Kinematic Structures, Diabatic Profiles, and Precipitation Systems in West Africa During Summer 2006
March 14, 2013
Hosted by Dick Johnson (advisor), Eric Maloney, Michael Kirby (Mathematics and Computer Science)
West Africa is a region characterized by great spatial contrasts in temperature, precipitation, and topography, which combine to create many complex and interesting weather phenomena. In particular, the area is home to a seasonal monsoon, propagating easterly waves, and some of the most intense thunderstorm systems on Earth. These types of events have both local and global effects – precipitation variability has a major bearing on regional water resource issues, while West Africa is also the source of many of the disturbances that develop into tropical cyclones in the North Atlantic Ocean. Unfortunately, atmospheric data has historically been very sparse in West Africa, leading to an incomplete understanding of many of these meteorological features and a corresponding difficulty in modeling them accurately. An exceptional opportunity for improvement on these fronts exists thanks to the African Monsoon Multidisciplinary Analysis (AMMA) field campaign, which collected an unprecedented quantity of observations throughout the region, with the most concentrated effort during the summer of 2006. This work uses a gridded analysis of radiosonde measurements obtained during AMMA and places those observations in the context of AMMA radar data and satellite rainfall estimates to examine the patterns of kinematic and diabatic quantities in West Africa relative to the summer monsoon phase, easterly wave disturbances, precipitation systems, and the diurnal cycle.

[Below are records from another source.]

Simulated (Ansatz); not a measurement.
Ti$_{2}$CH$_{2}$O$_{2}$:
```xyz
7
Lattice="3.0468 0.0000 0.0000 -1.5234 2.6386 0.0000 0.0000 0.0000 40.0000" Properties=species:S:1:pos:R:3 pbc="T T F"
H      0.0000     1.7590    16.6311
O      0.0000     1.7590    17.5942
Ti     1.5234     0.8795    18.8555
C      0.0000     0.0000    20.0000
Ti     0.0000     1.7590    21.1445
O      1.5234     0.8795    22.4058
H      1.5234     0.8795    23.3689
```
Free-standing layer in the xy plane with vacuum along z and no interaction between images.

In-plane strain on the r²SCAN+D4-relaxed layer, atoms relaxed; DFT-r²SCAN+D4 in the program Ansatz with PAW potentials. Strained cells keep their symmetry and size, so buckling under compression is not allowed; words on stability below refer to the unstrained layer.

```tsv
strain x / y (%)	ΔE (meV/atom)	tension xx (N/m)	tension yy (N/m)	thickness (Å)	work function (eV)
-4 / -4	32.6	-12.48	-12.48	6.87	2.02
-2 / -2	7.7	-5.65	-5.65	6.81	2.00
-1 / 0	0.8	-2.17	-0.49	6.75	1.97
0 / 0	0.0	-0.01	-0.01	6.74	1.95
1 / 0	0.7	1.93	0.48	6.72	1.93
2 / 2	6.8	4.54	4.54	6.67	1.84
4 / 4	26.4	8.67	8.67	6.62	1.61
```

Many unique aspects of West African weather compared to conditions elsewhere in the tropics are revealed by this study. The meridional transitions related to the West African monsoon comprise the predominant control on the location and intensity of precipitation at seasonal time scales, with variations in convective activity related to the Madden-Julian Oscillation contributing at 25 to 60 day periods. On shorter time scales of two to six days, easterly wave disturbances look to be the principal factor governing the timing of rainfall events, though especially persistent cold pools and residual cloudiness generated by thunderstorm systems also act as constraints on convective evolution on the days following a precipitation episode. One of the most distinctive traits of the study region in West Africa compared to other tropical areas is the particular prevalence of convective downdrafts, chiefly those associated with mesoscale zones of stratiform precipitation in thunderstorm complexes. These features, along with the gravity waves forced by their characteristic heating pattern, have an especially large influence on the time-mean atmospheric structure relative to the majority of the tropics. A comparison of the diabatic profiles from the AMMA dataset with those from other field projects indicates that the signals of both convective downdrafts and diurnal variations of the planetary boundary layer are much stronger in West Africa than in the previously studied regions. Beyond the mentioned differences, though, the AMMA profiles show resemblance to those from both western Pacific and eastern Atlantic field campaigns.
The vertical patterns of atmospheric variables tend to be complex and multi-layered in West Africa, suggesting that the area is home to an especially diverse cloud population, with contributions from numerous height regimes prominent enough to influence the mean state. Meridional differences within the domain of the analysis are evident, including indications of more intense convective updrafts toward the north, stronger effects of boundary layer mixing in the north, and a greater net influence of mesoscale convective system downdrafts toward the south. The diurnal cycle of precipitation appears most prominently shaped by convective initiation near areas of high topography and the subsequent development and long-distance propagation of extensive, well-organized thunderstorm systems, though there seem to be effects related to diurnal flow patterns near the Gulf of Guinea coast too. Inland, moisture transport achieved by the nocturnal low-level jet is a key influence on rainfall, with mixing by the daytime boundary layer playing an important function as well. Changes in the relative contribution and intensity of deep convective and stratiform heating and moistening patterns arise among different times of day and night, as the leading precipitation regime transitions from developing deep convection at midday to organizing thunderstorm systems by evening and propagating thunderstorm complexes with extensive stratiform rainfall overnight.
The analyses in the present work demonstrate a few different issues and caveats that need to be considered when utilizing observational or remote sensing datasets. Namely, the timing of radiosonde launches and the spacing of the sounding site array combined to create a delay between when convective systems passed the Niamey, Niger measurement site and when their effects were detected in the gridded AMMA sounding data. Similarly, infrared satellite rainfall estimates from the Tropical Rainfall Measuring Mission (TRMM) are shown to have a time lag of about three hours between when precipitation actually occurs and when it appears in the estimate product, complicating the intended use of the data in evaluating the diurnal cycle of rainfall.